"Feathers and Teeth" by Charise Castro Smith, at Mildred's Umbrella Company in Houston in 2017. Pictured: Maddie Calais. (Photo by Gentle Bear Photography)

Mildred’s Umbrella Theater Company Announces 2018-19 Season

The season will be the first in the company’s new home at Chelsea Market Theater.

HOUSTON: Mildred’s Umbrella Theater Company has announced its 2018-19 season, featuring two mainstage productions and a series of staged readings at the company’s new home at Chelsea Market Theater.

The season will start with Jen Silverman’s The Moors (Aug. 30-Sept. 15), a black comedy about the lives and works of the Brontë sisters, which follows two spinster sisters who live an isolated existence on the English moors. Artistic director Jennifer Decker will direct.

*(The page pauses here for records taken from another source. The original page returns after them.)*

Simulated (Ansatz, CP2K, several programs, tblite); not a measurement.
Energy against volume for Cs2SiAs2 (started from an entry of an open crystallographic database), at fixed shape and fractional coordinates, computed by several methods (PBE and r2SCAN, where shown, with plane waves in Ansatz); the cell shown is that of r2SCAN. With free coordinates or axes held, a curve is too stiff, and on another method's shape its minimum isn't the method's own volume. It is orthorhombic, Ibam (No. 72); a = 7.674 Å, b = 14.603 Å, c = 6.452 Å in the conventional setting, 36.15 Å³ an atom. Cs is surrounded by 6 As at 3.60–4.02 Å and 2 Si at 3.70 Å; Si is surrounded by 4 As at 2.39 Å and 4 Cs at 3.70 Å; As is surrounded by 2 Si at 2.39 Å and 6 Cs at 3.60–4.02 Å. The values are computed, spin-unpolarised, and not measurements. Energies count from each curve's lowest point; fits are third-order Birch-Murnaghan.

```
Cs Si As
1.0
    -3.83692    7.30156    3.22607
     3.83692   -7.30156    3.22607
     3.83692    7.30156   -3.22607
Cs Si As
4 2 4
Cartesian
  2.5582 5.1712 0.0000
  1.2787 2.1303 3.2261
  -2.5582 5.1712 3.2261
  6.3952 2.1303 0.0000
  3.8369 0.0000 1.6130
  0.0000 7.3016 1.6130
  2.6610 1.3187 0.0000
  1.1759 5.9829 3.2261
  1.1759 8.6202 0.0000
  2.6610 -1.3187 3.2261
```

Next up will be a staged reading of Cicely Hamilton’s Diana of Dobson’s (Nov. 5), presented in collaboration with the Classical Theatre Company, about an Elizabethan woman who comes into an unexpected inheritance and pretends to be a wealthy widow. The reading will be accompanied by a talkback with the artists and the play’s curator, Elizabeth A.M. Keel.

Following will be a series of readings called “Consenting Bodies” (Jan. 9-13, 2019), which will feature three plays all grappling with the question of consent.

The next mainstage production will be Cherise Castro Smith’s The Hunchback of Seville (March 7-23, 2019), about Maxima Terrible Segunda, Queen Isabella’s adopted, disfigured sister, and her rise to power when the queen falls ill. Philip Hays will direct.

The season will conclude with the “Museum of Dysfunction XI: A Festival of New, Short, Weird Plays” (June 16-29).

Also part of the programming will be the launch of a new outreach program, Mildred’s Umbrella Partners for A.R.T. The theatre will collaborate with local women’s service organizations to bring awareness to issues affecting Houston women through improv, writing, and role-play workshops.

Mildred’s Umbrella, founded in 2001, is a female-focused theatre committed to repairing the gender disparity onstage.